Always Be Gambling

A 500 mile Oregon off-road r̶a̶c̶e̶ navigation challenge

When your buddy tells you 3 days before the Gambler 500 that we’re going to buy a car for $400, register it, plan, pack, and drive that p.o.s. 500 miles through some of the most rugged Oregon terrain to collect waypoints and camp out, the only appropriate response is…“Cool, I’ll Venmo you.”

Above is Sheila, the most important member of Team Real Loose, a band of misfit road warriors destined for Gambler fame. Sheila is a 1992 Subaru Loyale, and judging by how well it took the ass-beating we gave it, probably the most well built vehicle of the H. W. Bush era.

The Gambler 500 is Burning Man meets Thunderdome. They can’t legally call it a race, but nor should they, because it is not about being the quickest team to hit all waypoints. It’s about gambling — with your money, your sanity, and your life.

But the Gambler is more about adventure, camaraderie, and exploration of wilderness, than a road challenge. I regularly gamble as a hobby, so this event was awesome. Thanks to David and Drew for pioneering, going to pick up Sheila, and painting it like a 90’s hair metal icon.

Even before the event started I was changing a flat tire. Can you tell which tire was the “good one”? Me either. What could go wrong?

The Oregon challenge took off from Portland Meadows, where over 700 cars gathered to head off across the state. The previous year they had 31 vehicles. So, I think in terms of events, the Gambler has hit upon a nerve. I assume next year they will tap that nerve and milk its for all it is $worth.

The rules were vague and almost non-existent on purpose, which is just how I like my rules. We were given options of three levels of waypoint routes (Long/Lat coordinates) to choose from. We chose the most difficult — called “Devil’s Butthole”, presumably because after driving into the Devil’s butthole it would be difficult to get out.

After a long wait while they spaced out staggered starts, we were released into the wild, only after we cut the line — We were gambling, after all.

Once on the road, we unanimously gave ourselves a 95% chance of not even making it out of Portland. For one thing, to drive in a straight line our steering wheel had to be turned and held exactly 20 degrees to the right. We were riding on cartoonishly small tires, had no power steering, about 4 inches of clearance, and the engine would not allow us to go over 55mph on the highway — which was fine because we were swerving all over the road like a fish out of water from a total lack of alignment.

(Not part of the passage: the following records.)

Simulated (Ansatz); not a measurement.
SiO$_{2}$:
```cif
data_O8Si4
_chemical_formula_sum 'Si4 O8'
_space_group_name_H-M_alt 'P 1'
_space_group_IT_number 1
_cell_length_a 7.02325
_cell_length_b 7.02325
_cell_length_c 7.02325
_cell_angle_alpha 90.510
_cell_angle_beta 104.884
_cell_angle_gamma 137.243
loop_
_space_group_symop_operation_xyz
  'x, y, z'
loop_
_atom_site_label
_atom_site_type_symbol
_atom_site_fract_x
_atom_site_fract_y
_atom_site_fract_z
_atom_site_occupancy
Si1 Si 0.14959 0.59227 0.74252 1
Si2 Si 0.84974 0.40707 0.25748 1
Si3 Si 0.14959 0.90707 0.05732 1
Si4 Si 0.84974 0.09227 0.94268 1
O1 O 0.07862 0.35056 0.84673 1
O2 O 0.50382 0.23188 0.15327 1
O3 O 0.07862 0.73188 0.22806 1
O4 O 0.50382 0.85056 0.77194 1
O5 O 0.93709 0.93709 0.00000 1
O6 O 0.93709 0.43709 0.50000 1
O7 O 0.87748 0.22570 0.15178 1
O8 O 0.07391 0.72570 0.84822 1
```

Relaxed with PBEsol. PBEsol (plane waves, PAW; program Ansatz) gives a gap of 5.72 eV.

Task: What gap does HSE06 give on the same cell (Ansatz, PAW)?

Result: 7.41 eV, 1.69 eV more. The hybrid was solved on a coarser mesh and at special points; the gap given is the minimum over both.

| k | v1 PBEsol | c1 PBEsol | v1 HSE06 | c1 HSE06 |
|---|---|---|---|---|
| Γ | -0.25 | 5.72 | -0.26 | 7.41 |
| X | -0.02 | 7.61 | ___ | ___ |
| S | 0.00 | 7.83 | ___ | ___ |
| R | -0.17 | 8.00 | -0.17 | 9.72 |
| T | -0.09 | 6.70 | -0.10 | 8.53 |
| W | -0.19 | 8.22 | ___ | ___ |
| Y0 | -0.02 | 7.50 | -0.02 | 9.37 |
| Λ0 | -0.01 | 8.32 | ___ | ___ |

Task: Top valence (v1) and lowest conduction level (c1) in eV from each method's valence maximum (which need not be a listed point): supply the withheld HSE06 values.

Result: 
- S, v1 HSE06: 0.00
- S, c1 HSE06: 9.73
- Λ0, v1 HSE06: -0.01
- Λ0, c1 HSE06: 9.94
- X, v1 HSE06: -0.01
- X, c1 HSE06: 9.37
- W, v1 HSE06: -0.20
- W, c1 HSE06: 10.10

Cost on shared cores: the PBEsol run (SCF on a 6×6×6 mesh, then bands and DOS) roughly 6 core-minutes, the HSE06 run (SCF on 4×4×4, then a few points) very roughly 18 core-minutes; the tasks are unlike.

The front passenger side window did not go down, and it was hot. So, we ripped apart the door and manually cranked it down.

These were mere minor setbacks in the early innings. We forged on and made it to Mt. Hood! If we were forced to go home then, we’d have flown our mission accomplished banner at Govt. Camp and headed home heads high. But we were just getting started. We gambled off to find our first waypoint on the East side of Mt. Hood National Forest. The route we took was down the Barlow Road. I was familiar with this trail, so I did not hesitate to put Sheila on the offensive. With Steel Panther blaring on the 1992 dolby system, we force fed Sheila some dirt and made haste.

We made it in one piece, with newly emboldened confidence in Sheila’s ability to take an absolutely brutal verbal and physical beat down.

We celebrated with “some” beer, and quickly gambled on to the next waypoint in Maupin. All along the trails there were beautiful sights and lots of other gamblers to ride with.

We were almost to the mid-point camp area at Hoodoo, where all the gamblers were gathering to camp. Instead of camping with everyone in a predestined spot, and in keeping with the true spirit of the event, we threw down some more chips and gambled on finding our own spot. With the sun going down we hustled to Santiam pass to search for a nice clearing.

Though no water, we did find a spot with a wide clearing for maximum Milky Way viewing.

We spent the night listening to Yani, and watching “the David show” — which basically consists of one hilarious joke that lasts continuously for 6 hours, or until he passes out.

Woke up the next morning, made some eggs and bacon, and packed up, ready to do some more gambling.

With the first day behind us as an incontrovertible success, we entered day 2 determined to break Sheila.

We were beginning to think she was the Bruce Willis of cars. Aside from us totally shattering her shocks, and changing tires 4 times, she was purring like a Hyena in heat.

Turns out, not only was Sheila unbreakable, she was actually rescuing other gamblers who were stuck in the mud. The Gambler crew gave out awards, but we definitely think they missed an important category of “100% stock” vehicles. We were pulling “non-stocks” out of thick mud!

With two more waypoints under our hood we headed for home, and rode our beastly chariot victoriously onto the Portland Meadows lawn.

Overall the event and Sheila far surpassed our expectations. We actually ended up giving Sheila back to the owner we purchased from for free, which felt awesome. What upstanding citizen hasn’t wanted to absolutely beat the shit out of a rental car before returning it?

We’re definitely doing the Winter Gambler, and I’m already thinking about what vehicle to mod for next year.

We learned a lot about ourselves on this epic journey. Just kidding, we didn’t learn a thing.

Life’s a gamble. Always call its bluff.